A type completer is a deferred (lazy) computation that is triggered when someone asks for a type of an entity. For example, if a method call is typechecked, the typechecker will ask the symbol representing the method for its type. If this particular symbol hasn’t been inquired for its type before, the associated type c0mpleter will be executed and the computed type will be stored. Once a type is completed, an associated type completer is discarded.
At the very high level the type checking consists of setting up the right completers for symbols and then forcing all completers according to the dynamic graph of dependencies between types and other entities in the typechecked program.

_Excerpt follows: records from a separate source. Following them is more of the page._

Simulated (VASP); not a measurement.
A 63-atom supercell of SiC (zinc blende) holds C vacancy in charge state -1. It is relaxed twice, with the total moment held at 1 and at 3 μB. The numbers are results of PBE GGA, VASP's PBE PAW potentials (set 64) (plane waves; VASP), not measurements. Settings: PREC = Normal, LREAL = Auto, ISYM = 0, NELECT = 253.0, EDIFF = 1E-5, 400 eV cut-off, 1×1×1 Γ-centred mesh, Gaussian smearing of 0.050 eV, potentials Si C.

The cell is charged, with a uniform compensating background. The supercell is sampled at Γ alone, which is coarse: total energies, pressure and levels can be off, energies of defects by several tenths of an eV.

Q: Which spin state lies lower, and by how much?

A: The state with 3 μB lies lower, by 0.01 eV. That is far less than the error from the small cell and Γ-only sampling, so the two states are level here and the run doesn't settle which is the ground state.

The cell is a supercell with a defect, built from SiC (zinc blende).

At the first sight, the idea of having lazy computations for all steps of the typechecking process looks elegant. However, at closer inspection completers as implemented in Scala and Dotty turn out to be problematic. Let me list a few issues.
The completer is supposed to hide an order in which types are computed. You just ask an entity for its type and either it has it already, or it will be computed for you and you don’t need to think about it. However, types in any non-trivial programming language permit many kinds of cyclic references. What happens when you have a cyclic dependency between completers? You get either some form of an infinite recursion (usually observed as an StackOverflowError) or logical errors when one of the completers observes a half-baked type and derives wrong results based on a wrong state of its dependencies. This issue is real and is a life-sustaining source of bugs. Here’s one instance of code that tries to handle cycles in Dotty:
The long comment refers to implementation details of other completers (we don’t even know which ones exactly). Type completers as a simple deferred computations do not offer any mechanism for dealing with cycles. An ad-hoc measures are invoked that cause the type completer abstraction to leak.
The design of type completers triggering other type completers and blocking on the result of dependent computation promotes deep stack traces. Each step of forcing a type completer is adding at least a few method calls to the stack. It’s common to see very deep stack traces while the Scala’s typechecking is running.
Deep method call stacks are not handled well by JVM’s JIT compiler. This results in a suboptimal runtime performance.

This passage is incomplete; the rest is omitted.